“If you don’t know where you are going, any road will get you there”
I grew up in an advertising household. My dad graduated from the Western Business School, then joined Russell T. Kelley Advertising, where he spent his whole career as an account service guy (or ‘suit’, in the parlance of the day). I remember him asking me one day what I thought of his new radio ad. When I told him I didn’t think much of it at all, he paused, then said, “well, you’re not in the target group anyways”. And so, started my early fascination with advertising … and marketing … and branding … design … psychology … research …
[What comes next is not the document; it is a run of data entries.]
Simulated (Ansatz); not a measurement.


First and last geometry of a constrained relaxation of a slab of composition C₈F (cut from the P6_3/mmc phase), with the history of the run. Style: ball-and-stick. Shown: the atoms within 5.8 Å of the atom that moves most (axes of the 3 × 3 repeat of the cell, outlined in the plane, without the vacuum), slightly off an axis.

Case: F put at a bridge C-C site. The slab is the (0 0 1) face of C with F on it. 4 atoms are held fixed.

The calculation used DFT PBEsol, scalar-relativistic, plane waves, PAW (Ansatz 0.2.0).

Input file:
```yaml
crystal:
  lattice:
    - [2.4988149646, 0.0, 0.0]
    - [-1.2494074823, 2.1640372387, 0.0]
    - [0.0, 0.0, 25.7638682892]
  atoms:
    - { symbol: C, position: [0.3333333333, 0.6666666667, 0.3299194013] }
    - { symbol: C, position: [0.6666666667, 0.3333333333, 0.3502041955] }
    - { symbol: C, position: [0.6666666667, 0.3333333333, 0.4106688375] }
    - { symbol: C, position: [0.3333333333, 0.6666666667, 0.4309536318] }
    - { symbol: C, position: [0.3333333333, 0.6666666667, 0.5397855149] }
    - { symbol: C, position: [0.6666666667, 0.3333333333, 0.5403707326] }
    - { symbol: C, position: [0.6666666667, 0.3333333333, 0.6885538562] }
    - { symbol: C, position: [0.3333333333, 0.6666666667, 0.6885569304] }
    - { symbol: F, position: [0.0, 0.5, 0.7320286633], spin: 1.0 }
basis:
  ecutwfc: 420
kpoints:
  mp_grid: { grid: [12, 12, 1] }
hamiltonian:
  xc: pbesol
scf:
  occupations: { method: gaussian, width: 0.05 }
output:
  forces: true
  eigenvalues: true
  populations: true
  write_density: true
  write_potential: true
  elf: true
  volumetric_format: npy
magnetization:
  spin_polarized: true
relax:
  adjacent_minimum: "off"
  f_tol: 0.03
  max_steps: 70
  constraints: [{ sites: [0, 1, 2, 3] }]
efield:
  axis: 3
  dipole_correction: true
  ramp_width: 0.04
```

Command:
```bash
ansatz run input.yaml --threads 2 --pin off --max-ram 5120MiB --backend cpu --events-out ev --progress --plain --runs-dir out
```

A marketer and advertiser at heart
Like my father, I’ve spent my entire career in the marketing and advertising arena. But unlike him, I have an even mix of agency and client-side experience, having worked for international advertising agencies like Leo Burnett and McCann-Erickson, and client side for familiar brands like Canadian Tire and Rogers Communications.
Marketing at work and play
I read a book recently that really struck a chord with me (The Vigorous Mind, Ingrid E. Cummings, 2009). In a world of increasing specialization, where people know more and more about less and less, the author argues for a return to a more holistic, generalist, Renaissance view of learning and living: to know something of many things. As a creative marketer and generalist, I like the idea of living in a world of both hard facts and abstract ideas. And I like the idea of leveraging the disciplines of marketing at work and at play. Whether you’re launching a new brand, redesigning your backyard or creating an Emcee wedding speech for people you hardly know, there’s much to be gained from applying marketing principles inside and outside the office.